‘The art of marketing is lost.’ ‘Social media is great at bigging itself up, not great at bigging brands up.’ I’ve been hit with these kind of comment regularly in 2016. It seems that that airwaves coming from social media doubters such as Mark Ritson have increased substantially during the year. It hasn’t been helped by reports that Facebook has grossly exaggerated its online video viewing figures and that Twitter could become the BlackBerry of the social media world.
Throw enough mud at a wall and eventually some of it will stick. To be completely fair, social media has been inexplicably throwing mud at its own wall recently. I’m going to chalk that down to bad aim (some duff moves from different senior figures and uncontrolled media). As someone who has created and sold a social media agency, built up a raft of digital businesses, and continually pushed social media as a viable digital marketing option, fending off the doubters gets tiring.
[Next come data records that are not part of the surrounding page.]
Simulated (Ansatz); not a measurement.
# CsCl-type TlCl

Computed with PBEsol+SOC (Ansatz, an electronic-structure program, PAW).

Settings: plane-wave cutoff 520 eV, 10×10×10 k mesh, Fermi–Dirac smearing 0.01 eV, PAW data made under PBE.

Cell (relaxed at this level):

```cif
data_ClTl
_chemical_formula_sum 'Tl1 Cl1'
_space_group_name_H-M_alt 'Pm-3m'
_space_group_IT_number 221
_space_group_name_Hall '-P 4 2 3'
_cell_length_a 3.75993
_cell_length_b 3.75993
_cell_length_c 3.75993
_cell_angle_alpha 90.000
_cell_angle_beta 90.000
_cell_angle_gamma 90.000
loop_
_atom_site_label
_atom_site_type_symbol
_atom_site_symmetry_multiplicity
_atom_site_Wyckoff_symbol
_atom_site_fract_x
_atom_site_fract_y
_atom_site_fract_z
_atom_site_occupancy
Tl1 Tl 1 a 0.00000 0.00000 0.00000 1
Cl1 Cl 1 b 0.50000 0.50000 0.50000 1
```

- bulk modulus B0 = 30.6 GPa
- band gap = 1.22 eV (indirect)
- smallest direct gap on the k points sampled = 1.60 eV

This is not about defending social media. Instead, it’s about trying to get the industry to understand its place and not be so quick to jump to conclusions based on data used in strange ways. Spin the figures any way you want, they are what they are and I’m not here to dispute them. What needs to be made clear is how social media actually works and what brands should expect from it.
Understanding social media’s true impact and its benefits is crucial to being able to fit it properly into your digital marketing strategy. This is where it is of the utmost importance to leave the emotion behind and concentrate on what the data tells you and what the traditional strengths of social are. Social media, like anything digital, evolves rapidly. Applying ideas and methods from even a year ago is not effective. The market has changed.
It is unarguable that the engagement rates on social media are dropping. According to a report by Forresters, per follower engagement for a brand is sitting at 2.3%, about half of what it was in 2014. But think about this. The same study shows that follower counts for top brands have skyrocketed — top brands now have more than double the average followers on Facebook than compared to 2014. On Instagram, it’s five times higher. Furthermore, brands are posting lots more content to compete with each other.
Straight away the competition is a lot tougher, and consumers are becoming more wary of brand content. Immediately there is a massive challenge to produce and share content that will actually be noticed by consumers. Even if they don’t directly engage with it (like it, click on it, heart it or whatever else), they will likely still notice it. The immediacy of social media incorrectly makes brands assume that the results return with the same immediacy. They don’t.
It’s about actually being realistic about what a social media win is today. It is not just an advertisement. If you are thinking of social media like that, you may as well just go and buy an ad somewhere.
Your aim is to create brand proof. Give consumers a reason to allow you a few seconds of their time. If they don’t react straight away, that’s not a loss. They gave you their attention, even briefly. That is the hardest part successfully completed. Just ask Amazon or Mr Porter how many times people visit their sites without purchasing something. Here are some shopping cart abandonment rates to digest.
If you win those vital few seconds, you’re in with a better shot of winning a few more seconds next time. Then a visit to your website. Finally a purchase. The consumer is growing used to your brand and message, they are feeling a connection. Connections don’t happen straight away. This is why I tell all of our clients that the content is so important — create helpful content, not sales content. The old idea of a content longtail from websites applies here, but it is a consumer longtail.
Content for social is not quick and easy. That’s a misnomer. It’s just as challenging as creating any other media if not more so. Brands need to be able to track the engagement they are creating on social. But if you harness the potential you can generate huge amounts of business. Those 50 people on the bus, all on their smartphones — look at what is engaging them, and produce something better.